The Massachusetts Supreme Judicial Court has decided to uphold the union loophole in state campaign finance law, meaning that the state will continue to give an unfair advantage to unions over businesses when it comes to political speech.
Massachusetts is one of only six states that prohibits employers—but not unions—from contributing to political parties, committees, or candidates. Kentucky had a similar lopsided ban until 2016, when a federal district court ruled the ban unconstitutional in response to a Goldwater Institute lawsuit. The Massachusetts loophole bans political contributions from employers while allowing unions, including out of state unions, to contribute up to $15,000 to a single candidate. Individuals can only donate up to $1,000. Under current law, unions may also contribute via political action committees, while PACs supported by employers are prohibited.
In 2015, the Goldwater Institute teamed with Massachusetts Fiscal Alliance founder Rick Green and board member Mike Kane to file a lawsuit to challenge this double standard. “The union loophole in Massachusetts’ campaign finance law is a clear violation of the constitutional rights of equal protection, free speech, and free association, preventing businesses from having the same say in that political process that unions do,” Goldwater Institute Senior Fellow Jim Manley said. “We’re disappointed the Court would allow such an outright ban on political speech to stand.”
A sharply worded concurring opinion from Justice Kafker criticized the majority for “not confront[ing] the complexities of differential treatment” between businesses and other groups. Justice Kafker concluded that the U.S. Supreme Court must decide whether discrimination against businesses is constitutional in “the post-Citizens United world.”
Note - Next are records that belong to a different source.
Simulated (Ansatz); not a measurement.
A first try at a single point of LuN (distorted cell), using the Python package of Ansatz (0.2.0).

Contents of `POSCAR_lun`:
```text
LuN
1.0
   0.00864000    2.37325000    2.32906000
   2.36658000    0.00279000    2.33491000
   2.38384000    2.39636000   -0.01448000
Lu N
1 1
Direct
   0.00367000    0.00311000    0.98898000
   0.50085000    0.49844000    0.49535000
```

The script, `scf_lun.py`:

“Today’s SJC ruling can only be described as a major disappointment that only further upholds the country’s most unfair state campaign finance law,” commented Paul D. Craney, a board member and spokesman for the Massachusetts Fiscal Alliance. “This is a major defeat for proponents of campaign finance reform. Since it was first enacted decades ago, the union loophole has tainted countless elections across our state, even giving a louder voice to out of state union bosses than Massachusetts residents and employers. Fortunately, we are evaluating the next steps and are considering bringing this case to the US Supreme Court, which would have good standing to intervene,” concluded Craney.